Tutorial 3 - AnamCollections - dealing with many similar objects¶

The AnamCollection code is designed to make it easy to deal with situations where you have many of the same type of class and want to perform analysis across them. For instance, in a sliding-window analysis, you may have a class which implements model fitting and metric measurement for a given window. You can then use an AnamCollection to easily collate the results together. You can consider AnamCollection to be a list of objects with additional helper functions to assist with the collation of data and HDF5 serialisation/deserialisation.

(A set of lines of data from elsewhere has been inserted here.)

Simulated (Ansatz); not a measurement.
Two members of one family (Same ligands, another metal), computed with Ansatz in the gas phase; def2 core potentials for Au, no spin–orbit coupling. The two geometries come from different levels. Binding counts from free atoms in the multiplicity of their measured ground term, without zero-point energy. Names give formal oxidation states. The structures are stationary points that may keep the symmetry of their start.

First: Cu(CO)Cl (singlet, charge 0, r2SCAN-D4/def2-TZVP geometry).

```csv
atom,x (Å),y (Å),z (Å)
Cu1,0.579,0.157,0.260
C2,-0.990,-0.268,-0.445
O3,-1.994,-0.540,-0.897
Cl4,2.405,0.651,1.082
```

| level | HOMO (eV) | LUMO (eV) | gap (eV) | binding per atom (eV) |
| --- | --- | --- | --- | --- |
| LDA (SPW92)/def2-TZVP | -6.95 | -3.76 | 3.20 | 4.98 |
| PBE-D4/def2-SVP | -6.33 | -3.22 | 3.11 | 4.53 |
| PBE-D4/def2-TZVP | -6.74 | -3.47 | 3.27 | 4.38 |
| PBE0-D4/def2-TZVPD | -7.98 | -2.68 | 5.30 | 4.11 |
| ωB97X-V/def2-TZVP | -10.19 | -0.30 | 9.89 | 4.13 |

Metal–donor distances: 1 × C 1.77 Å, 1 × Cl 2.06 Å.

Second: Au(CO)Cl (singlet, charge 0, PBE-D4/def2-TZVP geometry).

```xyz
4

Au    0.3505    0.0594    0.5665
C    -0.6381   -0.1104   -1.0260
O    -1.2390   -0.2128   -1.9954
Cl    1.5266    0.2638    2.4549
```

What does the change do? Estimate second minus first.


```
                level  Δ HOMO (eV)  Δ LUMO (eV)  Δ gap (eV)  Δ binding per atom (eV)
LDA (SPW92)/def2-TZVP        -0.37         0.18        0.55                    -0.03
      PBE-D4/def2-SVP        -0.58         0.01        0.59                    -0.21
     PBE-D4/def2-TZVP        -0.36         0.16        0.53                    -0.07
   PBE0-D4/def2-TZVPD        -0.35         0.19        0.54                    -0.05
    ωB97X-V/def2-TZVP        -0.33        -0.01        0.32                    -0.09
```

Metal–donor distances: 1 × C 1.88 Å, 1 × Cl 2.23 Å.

In general, you will want to subclass AnamCollection to use it. An example can be found in test_classes3.py:

#!/usr/bin/python3

from anamnesis import AbstractAnam, AnamCollection, register_class

class CollectableSubjectStats(AbstractAnam):

    hdf5_outputs = ['zstats', 'rts']

    hdf5_defaultgroup = 'subjectstats'

    def __init__(self, zstats=None, rts=None):
        """
        zstats must be a numpy array of [width, height] dimensions
        rts must be a numpy array of [ntrials, ] dimensions
        """
        AbstractAnam.__init__(self)

        self.zstats = zstats
        self.rts = rts

register_class(CollectableSubjectStats)

class StatsCollection(AnamCollection):
    anam_combine = ['zstats', 'rts']

register_class(StatsCollection)

In this case, we have two variables, each of which will be a numpy array. The AnamCollection class is specifically designed for use with numpy arrays.

As an example of using this class when writing, you can see test_script3_write.py:

#!/usr/bin/python3

import h5py
import numpy as np

from test_classes3 import CollectableSubjectStats, StatsCollection

# Create a collection to put our data into
collection = StatsCollection()

# Simulate 5 peoples worth of data
for person in range(5):
    # 10x10 zstats - low resolution image!
    zstats = np.random.randn(10, 10)
    # 100 trials - averaging 450ms
    rts = np.random.randn(100) * 450.0

    p = CollectableSubjectStats(zstats, rts)

    collection.append(p)

# Write the data to a file
f = h5py.File('test_script3.hdf5', 'w')
collection.to_hdf5(f.create_group('data'))
f.close()

Note that objects can be appended into the collection object using the normal .append() method and then be written into an HDF5 file as normal.

When using a AnamCollection derived object, the simplest form of use is to treat it as a list which will let you retrieve the objects stored within it. This can be seen in the first few lines of the script below.

In addition, if you request any of the members which are referred to in the anam_combine member variable on the collection, the class will collate all of the instances of the identically named variable from the objects in the list and return an object which has these objects stacked. In most cases, you will use this with numpy arrays - you will then end up with a numpy array with an additional dimension. I.e., if each object has a numpy array of dimension (10, 10) and you have 3 objects, the combined array will have size (10, 10, 3). The objects are accessed by just accessing it as a member variable; for instance, if the name data was in anam_combine and your collection was named collection, you could access the combined data by accessing collection.data. Note that this member will only be available once you have called the update_cache() function on the collection - this is for reasons of efficiency. Therefore, after modifying, adding or deleting members in the list, you should call update_cache(). There is also a clear_cache() function but it is rarely used.

For a full example, see test_script3_read.py:

#!/usr/bin/python3

from anamnesis import obj_from_hdf5file

import test_classes3  # noqa: F401

# Load our collection of data
c = obj_from_hdf5file('test_script3.hdf5')

# Demonstrate how we have access to each individual object
for p in c.members:
    print(p.zstats.shape, p.zstats.min(), p.zstats.max())

# Make sure that our cache is up-to-date before we demonstrate
# the stacked data methods
c.update_cache()

# Demonstrate that we have access to stacked versions of the data
print(c.zstats.shape)
print(c.rts.shape)